Every potential buyer views a property with at least a few biases and a laundry list of oh-no-nos. It’s unavoidable, and list-topping eyesores like shag rugs and creepy wallpaper patterns can leave house hunters distracted and maybe even a little disgusted.
Fortunately for them and you, most of those items are not your real enemy (yet) and can wait to be addressed. There are things far more heinous that could be hiding inside the walls, foundation and other dark corners.
We connected with a number of insightful veterans from the real estate and banking community who were willing to bestow upon you their wisdom. If you’re thinking of a new home (or even if you’re not), bookmark this page. This stuff could save you time, money and maybe even your life.
Forget about color swatches. Shell out the money to have a professional look closely at the home’s electrical system and how it’s installed. Fifty-seven percent of home fires are caused by faulty electrics. Make sure the house is up to date with safety standards required by the National Electrical Code.
Plumbing takes a serious bashing...daily. Know what you’re signing up for early. Septic or municipal sewer system? Lead pipes? Hot water heater? Understanding the pipes that keep your house running smoothly can save you major expenses later.
Look high and low for any sign of mold, mildew or musty smells. All of these could point to larger piping, ventilation, water leakage or even foundation issues. Look in cabinets, beneath sinks, and around the tile in bathrooms for those troublesome spots.
The highs and lows of weather can easily be tamed with the right machinery. Heating systems and AC units will be Dr. Jekyll and Mr. Hyde on the reg. You never know which side you’ll meet. When the first heat wave hits, don’t get caught with your shirt off and ice down your pants.
Make sure your appliances work for you, not the other way around. Word on the street is that most big appliances last 10 to 15 years, i.e., refrigerators, ovens, washer/dryers. Plan accordingly so awkward Craigslist encounters can be avoided indefinitely.
Having a roof over your head is the fundamental reason for buying a house. If said house is lacking in what literally gives you shelter, you have a problem. Roofs run anywhere from $300 for reparations to $12,000 for brand-spanking new.
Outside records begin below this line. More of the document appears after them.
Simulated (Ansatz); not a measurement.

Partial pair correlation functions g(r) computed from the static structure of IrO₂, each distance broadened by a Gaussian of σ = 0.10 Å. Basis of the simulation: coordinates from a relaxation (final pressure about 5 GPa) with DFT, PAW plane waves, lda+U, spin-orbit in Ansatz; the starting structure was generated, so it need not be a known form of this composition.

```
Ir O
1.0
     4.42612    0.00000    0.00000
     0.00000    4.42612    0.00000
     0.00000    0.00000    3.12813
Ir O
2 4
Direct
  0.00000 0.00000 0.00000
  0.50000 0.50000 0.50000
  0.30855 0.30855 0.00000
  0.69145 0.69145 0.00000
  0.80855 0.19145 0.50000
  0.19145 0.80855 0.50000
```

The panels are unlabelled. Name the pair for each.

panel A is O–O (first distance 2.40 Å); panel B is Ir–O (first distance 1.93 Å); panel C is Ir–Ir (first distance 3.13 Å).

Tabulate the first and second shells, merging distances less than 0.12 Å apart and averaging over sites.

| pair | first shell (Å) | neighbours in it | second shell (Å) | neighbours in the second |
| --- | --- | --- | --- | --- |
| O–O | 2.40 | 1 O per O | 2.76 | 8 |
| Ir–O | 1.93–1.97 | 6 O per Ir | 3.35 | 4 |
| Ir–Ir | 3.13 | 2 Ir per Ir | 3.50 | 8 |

And they can be hella expensive. Like with most things in life, asking a few questions will get you moving. According to the U.S. Census Bureau, the average household spends $2,197 on property taxes a year. They are real, not a monster that your parents made up to scare you.
Floods, fires, tornadoes, hurricanes and epic snowstorms can and will happen, it’s been proven time and again. The least you can do is check if your snow blower needs an upgrade. Be prepared, do research on the house’s history, and carry homeowners insurance to cover any unforeseen issues.
Keep in mind that cosmetic mistakes and color schemes can be updated at your leisure, it’s the bones and core components that you need to be most concerned about. So keep this list close and hire a professional inspector, because shelling out for the “big money things” that make a house tick is not an ideal way to start life in a new home.